I could talk about the ridiculous good fortune of finding our fixer – which wasn’t luck at all but the result of smart hard work. Aniya tracked down a reporter who’d published a story in Washington Post on communities in Puerto Rico without power and got us a phone call with her. The reporter connected us to Mardelis Jusino, a San Juan journalist and attorney who provided legwork services to media covering post-hurricane issues. We contacted Mardelis and were able to negotiate a fee we could afford for her time before our trip and during – and she brought us directly to the amazing people we photographed with for two of the three locations we documented. Mardelis’s insight and passion for helping people is how we gained such access so quickly – she unlocked Puerto Rico for us. The bulk of the money we raised for this project went to pay for her services and she was worth every penny and more.

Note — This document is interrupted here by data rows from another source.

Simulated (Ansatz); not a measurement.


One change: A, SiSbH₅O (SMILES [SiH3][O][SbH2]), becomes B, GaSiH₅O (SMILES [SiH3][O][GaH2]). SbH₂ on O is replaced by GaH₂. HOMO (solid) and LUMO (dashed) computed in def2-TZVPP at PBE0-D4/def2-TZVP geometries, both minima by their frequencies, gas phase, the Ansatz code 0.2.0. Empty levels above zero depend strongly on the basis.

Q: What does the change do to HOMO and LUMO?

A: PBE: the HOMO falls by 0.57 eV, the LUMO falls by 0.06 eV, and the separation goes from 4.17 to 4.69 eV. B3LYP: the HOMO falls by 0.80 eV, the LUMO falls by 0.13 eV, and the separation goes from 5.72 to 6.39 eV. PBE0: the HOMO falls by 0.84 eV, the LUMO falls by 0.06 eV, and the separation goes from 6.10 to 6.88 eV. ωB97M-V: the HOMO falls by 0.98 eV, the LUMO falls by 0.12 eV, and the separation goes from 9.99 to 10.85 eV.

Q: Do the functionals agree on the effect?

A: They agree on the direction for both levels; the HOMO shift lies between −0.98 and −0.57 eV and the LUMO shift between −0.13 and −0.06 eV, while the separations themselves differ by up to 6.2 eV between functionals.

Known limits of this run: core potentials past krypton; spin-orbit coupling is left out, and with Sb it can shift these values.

“If you want to embark on a project like this, finding your inside person is your most important step.”
I could talk about the pain of taking in story after story of suffering. Of the frustration and exhaustion behind the eyes of so many people. I could also talk about the deep, bright bedrock of optimism and resilience that right alongside the pain. I worry that there are not answers for many of the people that we met and photographed. I marvel at their faith and their concern for their neighbors. These aren’t neighbors who just ask how you’re doing when they see you on the street: these are neighbors who walk miles to bring you food, stretch a tarp over your wrecked house, dig you from the mud, or come when you call because your son is suicidal. Neighbors who won’t let you die when government assistance can’t reach you or won’t.
I could talk about how I asked one of these strong people how they took in all this trouble and managed it in their hearts and they said, “we’re strong because they need us to be strong and find solutions, but when we’re alone in our office, we cry together.” I could talk about how our families handled life without us for a week – our spouses stepping up and letting us go do this thing we needed to do.
I could talk about How. Damned. Proud I am of Aniya and I for making this happen.
I could talk about How. Damned. Scared I am that there is no outlet for these stories that people entrusted to us, hoping that in doing so, help might come to them at last. That someone might care, at last. That they aren’t forgotten after all.
I could talk about how much more of this kind of work I want to do.
I could. Or I could let the pictures do the talking.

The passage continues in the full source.